Birthday Bucket
I love this idea.
You’ve got to be kidding.
But, what about…
I just spent over an hour looking at RSS feeds from blogs I enjoy reading, and I’m fired up. My “personal learning network” includes blogs from teachers, a powerful new blog from the people we “teach” (HA!- they teach us), blogs from people who would probably consider everything I do or write to be trivial, blogs that intrigue me, blogs of well-organized people who write with the authority of an op-ed columnist, and blogs intended as outgoing information-providers not much interested in response. My Google Reader also has feeds from REALLY techie places whose content I add to my “I really should/want to learn about this” list and feeds from traditional pubs that rework the same content multiple times each week into at least five versions to make their feeds look more prolific. But you don’t care who is on my reader, anyway.
But what a great way to start a birthday: finding things I am excited about, feel strongly about, must argue with, or am simply fascinated by: things I want to do, think about, learn, comment on, and more. This is my “bucket list” of things I want to do–not before I die, but before the bucket overflows. If I keep drawing things from the bucket, I can keep adding. My bucket is latex and expands like a swim cap under a faucet (try that experiment sometime, if your children are not swimmers— you can make it large enough to HOLD a swimmer). The first addition this year is the idea of a Birthday Bucket.

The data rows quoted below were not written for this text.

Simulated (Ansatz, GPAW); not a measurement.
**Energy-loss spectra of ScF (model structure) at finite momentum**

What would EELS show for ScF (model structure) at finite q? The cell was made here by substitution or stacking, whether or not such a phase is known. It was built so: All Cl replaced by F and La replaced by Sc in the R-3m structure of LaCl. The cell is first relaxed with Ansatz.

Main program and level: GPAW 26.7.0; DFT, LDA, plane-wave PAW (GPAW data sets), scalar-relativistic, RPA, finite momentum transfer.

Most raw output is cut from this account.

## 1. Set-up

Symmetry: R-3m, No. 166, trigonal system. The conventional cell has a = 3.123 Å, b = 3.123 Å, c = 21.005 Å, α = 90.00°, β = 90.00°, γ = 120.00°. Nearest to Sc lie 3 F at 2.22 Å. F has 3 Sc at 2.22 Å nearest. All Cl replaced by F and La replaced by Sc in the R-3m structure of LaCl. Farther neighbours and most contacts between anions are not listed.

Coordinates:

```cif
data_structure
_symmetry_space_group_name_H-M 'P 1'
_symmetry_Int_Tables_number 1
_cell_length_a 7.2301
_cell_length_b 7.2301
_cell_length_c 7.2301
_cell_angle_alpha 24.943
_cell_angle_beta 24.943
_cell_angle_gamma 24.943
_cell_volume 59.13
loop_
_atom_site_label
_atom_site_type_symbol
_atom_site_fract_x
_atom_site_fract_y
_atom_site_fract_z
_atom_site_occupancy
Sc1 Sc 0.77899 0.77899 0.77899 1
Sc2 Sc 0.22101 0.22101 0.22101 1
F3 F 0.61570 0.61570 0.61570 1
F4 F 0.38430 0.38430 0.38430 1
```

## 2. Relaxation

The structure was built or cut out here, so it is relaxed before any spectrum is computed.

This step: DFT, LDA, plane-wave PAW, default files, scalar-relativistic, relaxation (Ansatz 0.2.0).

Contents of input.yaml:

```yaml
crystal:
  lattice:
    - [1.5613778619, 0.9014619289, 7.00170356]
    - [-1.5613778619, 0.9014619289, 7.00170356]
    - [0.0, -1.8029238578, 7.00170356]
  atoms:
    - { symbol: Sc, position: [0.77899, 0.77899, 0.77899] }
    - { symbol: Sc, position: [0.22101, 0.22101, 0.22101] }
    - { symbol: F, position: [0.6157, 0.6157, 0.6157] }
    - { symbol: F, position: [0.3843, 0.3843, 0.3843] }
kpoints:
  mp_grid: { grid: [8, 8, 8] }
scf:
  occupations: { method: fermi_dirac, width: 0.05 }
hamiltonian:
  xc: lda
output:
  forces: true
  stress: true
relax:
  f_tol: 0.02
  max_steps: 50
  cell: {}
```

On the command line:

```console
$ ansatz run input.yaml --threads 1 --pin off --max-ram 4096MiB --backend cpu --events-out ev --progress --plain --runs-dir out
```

The Birthday Bucket idea is a hitch-hike on the “Annual Report” contest (deadline tomorrow…I probably won’t make it this year). What better idea on your birthday than to reflect and build a visual representation-in-four of the past year’s accomplishments/events/questions/thoughts/travels, etc. ?
Of course, Think-Like-a-Teacher me says this is something we could ask students to share in lieu of unhealthy birthday treats on their own birthdays. Imagine a fresh 8-year old’s visual version of being 7-going-on-8. We say kids are not reflective at this age, but wouldn’t that be a terrific skill to start building at a young age? Imagine how it would blossom when adolescence injects new questioning…and how great the retrospective of Birthday Buckets would be when trying to decide about life after high school or (in a dream world) what to STUDY in high school. Here are the instructions:
Birthday Bucket
Create a way to SHOW (not tell) what you are learning, wondering, fired up about, simply MUST say something about, have accomplished, or just think is special about you right now and over the past year. Put the items in some sort of “Birthday Bucket” of at least four elements that others can ask about, explore, see, feel, hear, or even taste. The bucket must be preserved in some way so you can look at it in months/years to come. Use any tools you enjoy and at least one tool you have never tried before.
Stir. Share freely. Welcome comments.
This blog entry is my Birthday Bucket for this year:
What a great idea. I love the visual aspect of it as well as a way of recording those ideas that you are passionately interested in but aren’t sure how you’ll make them happen. As we all know, the first step to achieving something is SAYING it. So, by acknowledging these bucket items we are saying them and then they just might happen! Very cool.